As ride-for-hire businesses, Uber and Lyft love to proclaim they aren’t like your old-fashioned taxicab services.
Here’s Missouri Rep. Kirk Matthews, a Franklin County Republican, regurgitating the explanation spoon-fed by the companies to the public.
“It’s a different business model built on a technological platform,” he said. “They are a cyber-marketplace connecting drivers and riders.”
So ... a driver in a vehicle picks up passengers and transports them to their destination.
Sounds exactly like what a taxicab company does.
And that’s largely why Kansas City and other governments have decided in the last few years to hold Uber, Lyft and taxicab firms to strict regulations when it comes to background checks for drivers and the safety of their vehicles.
Matthews, however, wants to kill the ability of cities to protect the public.
He’s sponsoring a bill, which made it through a committee this week, that would require Uber and Lyft to only meet looser state requirements. Local officials could not set tougher rules than the minimal ones established in Jefferson City.
It’s all part of a sneak attack that the ride-for-hire companies are pushing in Jefferson City. It comes less than a year after Kansas City Mayor Sly James, the City Council and the businesses bitterly fought over, but then eventually agreed on some sensible regulations.
The Kansas City pact came in the midst of Uber’s petulant engagement in other high-profile battles in Kansas and elsewhere over regulations.
The new Missouri bill should be an obvious target to shoot down for General Assembly members who whine all the time about federal rules being imposed on state government.

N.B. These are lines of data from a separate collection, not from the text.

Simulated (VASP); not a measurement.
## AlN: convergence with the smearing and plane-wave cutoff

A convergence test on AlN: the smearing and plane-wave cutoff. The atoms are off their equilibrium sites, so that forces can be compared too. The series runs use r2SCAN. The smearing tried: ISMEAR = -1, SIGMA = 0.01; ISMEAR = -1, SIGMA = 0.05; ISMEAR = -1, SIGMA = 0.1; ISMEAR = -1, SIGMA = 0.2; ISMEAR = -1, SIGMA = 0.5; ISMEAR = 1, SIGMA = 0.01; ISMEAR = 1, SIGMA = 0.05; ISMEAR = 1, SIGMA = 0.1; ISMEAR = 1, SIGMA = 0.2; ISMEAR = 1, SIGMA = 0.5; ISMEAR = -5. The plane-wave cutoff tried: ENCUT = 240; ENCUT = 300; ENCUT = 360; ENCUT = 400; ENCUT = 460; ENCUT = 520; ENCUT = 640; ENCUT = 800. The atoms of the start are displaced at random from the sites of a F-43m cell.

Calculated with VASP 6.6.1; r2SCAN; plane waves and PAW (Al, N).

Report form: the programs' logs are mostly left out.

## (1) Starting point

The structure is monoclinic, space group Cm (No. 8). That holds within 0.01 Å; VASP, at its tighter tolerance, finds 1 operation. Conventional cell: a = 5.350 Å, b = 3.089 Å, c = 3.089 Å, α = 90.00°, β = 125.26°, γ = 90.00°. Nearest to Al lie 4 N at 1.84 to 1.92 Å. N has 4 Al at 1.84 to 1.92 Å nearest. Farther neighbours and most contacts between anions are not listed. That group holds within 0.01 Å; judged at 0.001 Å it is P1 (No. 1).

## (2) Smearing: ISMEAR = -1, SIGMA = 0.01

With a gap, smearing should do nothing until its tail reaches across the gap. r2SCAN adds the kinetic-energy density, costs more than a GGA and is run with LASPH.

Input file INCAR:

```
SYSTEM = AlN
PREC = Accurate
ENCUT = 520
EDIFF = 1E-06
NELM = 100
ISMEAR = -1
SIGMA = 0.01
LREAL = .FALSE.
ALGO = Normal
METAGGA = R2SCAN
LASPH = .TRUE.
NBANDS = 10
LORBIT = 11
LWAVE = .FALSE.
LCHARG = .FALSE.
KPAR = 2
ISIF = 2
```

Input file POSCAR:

Yet state lawmakers so far are playing deaf to the pleas of city officials, listening instead to the 11 Uber-hired lobbyists.
Making matters worse, the new state legislation also would relieve taxi companies from stricter local regulations.
And in a startling and unfair ploy, drivers for all these businesses would be excused from having to pay the earnings tax in Kansas City or St. Louis. Just for grins, it appears, the General Assembly is taking away a city’s right to impose fair taxes on everyone.
Get beyond the hype spread by Uber and Lyft and there’s no compelling reason to let them off the hook when it comes to establishing tough public safety rules. Locally elected officials deserve that power. The state bill should be killed.